Compliance statements from Interseroh

Compliance statement from the Executive and Supervisory Boards of INTERSEROH SE on the recommendations of the governmental commission on a German Corporate Governance Code according to § 161 AktG (German Companies Act) (as amended on 26 May 2010) 

The Executive and Supervisory Boards declare that the recommendations of the governmental commission on a German Corporate Governance Code have been followed since 24 April 2003 with the exceptions named in the compliance statements.

INTERSEROH SE will satisfy all recommendations of the governmental commission on a German Corporate Governance Code as amended on 26 May 2010 with the following exceptions:

To 2.3.1 postal vote

Explanation:There will be no postal vote. Since the articles of association of INTERSEROH SE do not foresee any authorisation for a postal vote, this recommendation cannot be applied to INTERSEROH SE.
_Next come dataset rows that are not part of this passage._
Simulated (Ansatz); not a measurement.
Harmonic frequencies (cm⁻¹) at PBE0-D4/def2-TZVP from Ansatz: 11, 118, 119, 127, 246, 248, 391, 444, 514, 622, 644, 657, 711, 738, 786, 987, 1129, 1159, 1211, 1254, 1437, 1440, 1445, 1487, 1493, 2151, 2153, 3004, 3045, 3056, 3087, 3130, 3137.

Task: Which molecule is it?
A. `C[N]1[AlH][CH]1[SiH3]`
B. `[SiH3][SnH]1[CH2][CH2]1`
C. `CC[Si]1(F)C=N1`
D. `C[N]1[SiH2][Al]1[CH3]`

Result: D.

To 2.3.2 electronic transmission

Explanation:The call for the general meeting along with the corresponding documents will not be sent by electronic means. At the annual general meeting of INTERSEROH SE on 17 May 2011, 7,610,590 of the total issued shares of 9,840,000 were represented. This corresponds to 77.34 percents of the equity capital. On account of the high presence of the represented equity capital it can be assumed that the classic postal channel is sufficient for the invitation and an additional transmission per e-mail would have no advantage for the shareholders

To 4.2.3 compensation system for the Executive Board

Explanation:The remuneration for the board members of INTERSEROH SE is not based on a multiannual basis for assessment but on two components: the fixed annual salary and the variable participation. Both boards have close personal relationships with the company, on the one hand as principal shareholders and on the other by the contribution of a family-owned business. Taking these special circumstances into account, no further financial incentive has to be created to generate interest in a sustainable corporate development.

To 5.1.2 appointment of the Executive Board

Explanation:Board members of INTERSEROH SE can be appointed for a period of more than five years in order to safeguard a long-term succession plan. There is no age limit for board members. Through the conviction that a long-term corporate planning is economically advantageous for the company, the articles of association of INTERSEROH SE permit the appointment of executive boards for a period of six years and with no age limits.  A new Executive Board is chosen on the basis of qualification, so that no women's quota is planned.

To 5.4.1 definition of the Supervisory Board's goals

Explanation:Since the Supervisory Board cannot determine which members of the board are to be elected by the shareholders, it has set itself goals corresponding to the DCGK for the nominations; a report is made on these within the scope of a nomination. At the same time the Supervisory Board points out that it will not make or refrain from making any suggestions because a candidate has or does not have a certain diversity property.

To 5.4.2 composition of the Supervisory Board

Explanation:Dr. Eric Schweitzer, Chairman of the Supervisory Board, is CEO (Board of Directors) of the ALBA Group plc & Co.KG. The professional counselling and supervision of the management is the key aspect in the composition of the Supervisory Board. Supervisory Board members may be suitable for this even if they do not satisfy the independence criteria in the intendment of article 5.4.2 of the German Corporate Governance Code.

To 5.4.6 remuneration for members of the Supervisory Board

Explanation:The supervisory work of the members of the Supervisory Board is carried out in return for payment. The Supervisory Board members do not receive additional success-oriented remunerations alongside the fixed remunerations based on the actual work. There are no plans to introduce a variable remuneration since the company is if the opinion that this would not constitute a significant improvement to the incentive to monitor the Executive Board.